For example in Peter Singer's book The Life You Can Save: How to Do Your Part to End World Poverty, Singer says, "In the past 20 years alone, it [the human killing of animals for food] adds up to more death than were caused by all the civil and international wars and government repression of the entire twentieth century, the century of Hitler and Stalin." Singer then asks that if this number of deaths was caused to humans "how much would we give to prevent those horrors?" However, he then contrasts that thought by asking "yet how little are we doing to prevent today's even larger toll and all the misery that it involves?" Similarly, English philosopher Jeremy Bentham advocates for animal rights by comparing slavery to current animal conditions. He writes if the blackness of skin is no reason why a human being should be abandoned to torment, then it may one day come to be recognized that the number of the legs are reasons equally insufficient for abandoning a sensitive being to the same fate. Like human rights, animal rights constitute various liberties that many people claim are violated in today's society
Factory farming is a form of intense agriculture to get as much food and profits for the smallest amount of resources. Often, this results in a large number of animals in a very small space. (CAFO= concentrated animal feeding operations). This is not only inhumane but not to mention unsanitary. These animals are bred to grow quickly and as big as possible. Some animals grow 3 times faster than if they were just left alone, and according to PetPedia, 50 billion animals are produced each year, with 99% of all animals being made at factory farms (https://petpedia.co/factory-farming-statistics/).

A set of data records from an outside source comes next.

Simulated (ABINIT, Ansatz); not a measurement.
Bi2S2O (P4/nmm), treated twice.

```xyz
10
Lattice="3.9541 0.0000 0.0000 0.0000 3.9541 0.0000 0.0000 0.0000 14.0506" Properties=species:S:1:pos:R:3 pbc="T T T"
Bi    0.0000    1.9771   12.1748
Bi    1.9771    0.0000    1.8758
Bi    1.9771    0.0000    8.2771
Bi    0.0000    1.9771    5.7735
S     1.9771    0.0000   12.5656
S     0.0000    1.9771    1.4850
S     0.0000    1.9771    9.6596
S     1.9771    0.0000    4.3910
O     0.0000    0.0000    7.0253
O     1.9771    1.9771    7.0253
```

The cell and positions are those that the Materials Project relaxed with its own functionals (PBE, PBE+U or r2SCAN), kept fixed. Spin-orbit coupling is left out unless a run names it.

Factory farming not only puts animals but also the environment in unsustainable conditions. For example, chickens are often debeaked due to a lack of space in chicken coops. This is the process of clipping their beaks with a hot blade to a shorter length so that when they are in these coops they do not cause injury to other chickens, cause death to others, or resort to cannibalism. According to PetPedia, modern chickens have had a 220% increase in body fat compared to chickens from the 1950s. This occasionally happens to Broiler chickens -- chickens grown just for their meat. This added bodyweight is unnatural and some chickens cannot sustain their own bodyweight causing their legs to collapse. Therefore, they are often unable to reach food or water and often die early. To give you an idea of this abnormal production rate, there were about 7.61 billion chickens produced from January 2020 to October 2020 -- about the size of the human population in NINE months (the time it takes to make a human baby).
However, because the human population is rapidly growing, factory farms seemingly have no other options if they want to sustain the growing human population. According to a World Population Clock, the human population grows about 1.05% each year. While this number might seem insignificant in your statistics classes, when paired with the global population of about 8 billion, 1.05% becomes a number in the tens of millions. Also, as bad as they may be, factory farms provide millions of jobs and incomes to families that may be living differently without that source of income.
So what's an alternative for factory farming?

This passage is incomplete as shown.